Then I’ll come across a malacca cane, tarnished at the handle, or maybe an Edwardian waistcoat resting proud but inanimate, like a fossil from a distant era. And again I’ll wonder, “Who might have brought this to life? Perhaps someone whose sole occupation was elegance?”

Long ago there was a rare breed of man, part gentleman and part fop, classified as “dandy.” Though similar men exist today, for the most part dandies, like dinosaurs, those other great rulers of the earth, are dead and deeply buried, proving the old saying that the bigger they are, the harder they fall.

So let’s dig for bones.

In the beginning God created Brummell. One of history’s great nonconformists, George Bryan “Beau” Brummell was the son of a middle-class secretary who had no specific occupation, great fortune, nor claim to fame. But since what really matters is never what you know but who you know, Brummell made friends at Oxford with the Prince Regent George IV, who promptly took Brummell to the apex of high society, where any other mortal would have suffered altitude sickness. Soon the Beau created a horde of sycophants who copied his cool manners and faultless attire, while distilling a magic elixir throughout London drawing rooms.

What were its ingredients? In a society liberated by affluence but chained by propriety, Brummell filled the immensely important function of alleviating boredom. He did this through the supernatural recipe of mordant wit, a kind of polite impudence, and a simple, sober wardrobe.

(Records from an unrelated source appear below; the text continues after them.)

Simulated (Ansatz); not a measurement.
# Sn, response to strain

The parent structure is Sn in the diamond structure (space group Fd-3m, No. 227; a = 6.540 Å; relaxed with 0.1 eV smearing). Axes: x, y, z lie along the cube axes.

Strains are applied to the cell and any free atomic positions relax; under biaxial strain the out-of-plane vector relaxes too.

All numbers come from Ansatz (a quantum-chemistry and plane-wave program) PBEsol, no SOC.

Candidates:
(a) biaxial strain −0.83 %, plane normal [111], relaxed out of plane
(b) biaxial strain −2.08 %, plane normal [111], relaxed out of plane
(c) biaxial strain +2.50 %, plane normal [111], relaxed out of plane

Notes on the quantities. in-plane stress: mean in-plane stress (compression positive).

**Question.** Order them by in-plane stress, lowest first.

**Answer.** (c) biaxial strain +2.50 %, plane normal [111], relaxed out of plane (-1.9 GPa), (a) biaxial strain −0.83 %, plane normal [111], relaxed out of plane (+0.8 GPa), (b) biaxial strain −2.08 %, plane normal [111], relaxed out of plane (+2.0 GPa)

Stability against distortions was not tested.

So contrary to the word’s connotations today, a “dandy” is not a wearer of ostentatious clothing. Brummell’s distinction lay in the subtle, almost subliminal conveyance of a style that was at once the repudiation of all styles. It was the cut and cloth of his suits, the shine on his boots, and above all the perfect knot of his cravat that men admired and sought to emulate.

Brummell’s best biographer is the eloquent Barbey d’Aurevilly, a Catholic royalist who chronicled his humble hero’s divine ascension while offering a philosophical appraisal of the dandy personality in his 1847 tome “Of Dandyism And George Brummell.” Barbey held the Englishman in the highest esteem, insisting that “his beauty was intellectual” and that his physical appearance bore all the marks of mind triumphing proudly over matter. His analysis of the dandy soul — for a dandy is far from merely a gilded shell — is written with an unmistakably transcendental vocabulary. All the intangible aspects of the dandy, which diffuse like a fog and shroud him in mystery, are what interest Barbey, and find their consecration in the metaphysical language he employs. Barbey concludes that the cold elegance, blasé mien, and calm exterior revealing strength all contribute to a resolute character basking in the refined tranquility of a kind of sartorial Nirvana.

But with dandyism, a form of role-playing in which the dandy is simultaneously actor, director and audience, there is a stark difference between appearance and reality. Dandyism is a mask which often conceals an ineffable frown. The melancholy poet Charles Baudelaire tried to give dandyism a heroic quality, seeing it as a way of imposing order and beauty upon a chaotic and ugly world. Furthermore, he felt that as artists and intellectuals found themselves increasingly ostracized in an industrial, democratic and middle-class culture, they should cultivate visual distinction through dress and behavior to express their singular position in society. Like a religious follower, the dandy lives by commandments, the difference being that his are self-imposed.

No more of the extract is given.